China’s manufacturing PMI for March rose by a solid 1.2ppt to 49.7, as compared with market forecast of 49.4. According to the earlier data, the index shows solid seasonality tends to increase in March due to the effects of Chinese New Year. The index rose at an average of 0.9pt from February to March during 2011-2015.

March’s PMI data hints that manufacturing demand is stabilizing, according to ANZ. New export orders and new orders rose 2.8ppt. Actually, new export orders returned to expansionary territory, rising to 50.2. Meanwhile, output index rose to 52.3, whereas factory activities appeared to have warmed up.

Rise in infrastructure spending and rebound in electronic supply chains recently are expected to have driven the rise in PMI, added ANZ. China’s March PMI data implies that the country can attain an economic growth of 6.5% in the first quarter of 2016. Manufacturing PMI for January to March 2016 averaged 49.5. This is similar to the levels seen for the same period in 2015 and previous quarter, which recorded GDP growth of 7% and 6.8% respectively.

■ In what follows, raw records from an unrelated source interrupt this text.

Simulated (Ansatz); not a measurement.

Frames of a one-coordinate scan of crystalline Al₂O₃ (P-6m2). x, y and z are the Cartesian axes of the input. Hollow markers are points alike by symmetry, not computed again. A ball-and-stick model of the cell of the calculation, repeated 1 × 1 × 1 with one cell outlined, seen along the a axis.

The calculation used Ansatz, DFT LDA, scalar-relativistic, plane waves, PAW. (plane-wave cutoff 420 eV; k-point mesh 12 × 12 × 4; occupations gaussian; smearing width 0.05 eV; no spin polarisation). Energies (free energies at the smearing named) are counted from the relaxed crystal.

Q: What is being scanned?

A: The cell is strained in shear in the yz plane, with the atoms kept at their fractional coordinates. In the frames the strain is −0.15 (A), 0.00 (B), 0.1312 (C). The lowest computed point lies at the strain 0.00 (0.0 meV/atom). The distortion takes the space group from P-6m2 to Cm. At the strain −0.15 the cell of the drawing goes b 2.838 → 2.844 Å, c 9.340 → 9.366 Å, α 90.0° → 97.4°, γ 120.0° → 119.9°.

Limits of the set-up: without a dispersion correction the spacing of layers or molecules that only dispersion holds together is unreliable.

Meanwhile, services sector in China remain upbeat that was seen by high non-manufacturing PMI, which rose to 53.8 in March. Momentum of growth has not dropped considerably. However, PBoC’s monetary stance is likely to remain accommodative, according to ANZ.

Our call remains for it to cut the RRR by 150bps for the rest of the year as deflationary risk remains high. In the near term, however, the central bank will be more inclined to manage market liquidity through unconventional tools and OMO. The next RRR cut will likely be in June”, says ANZ.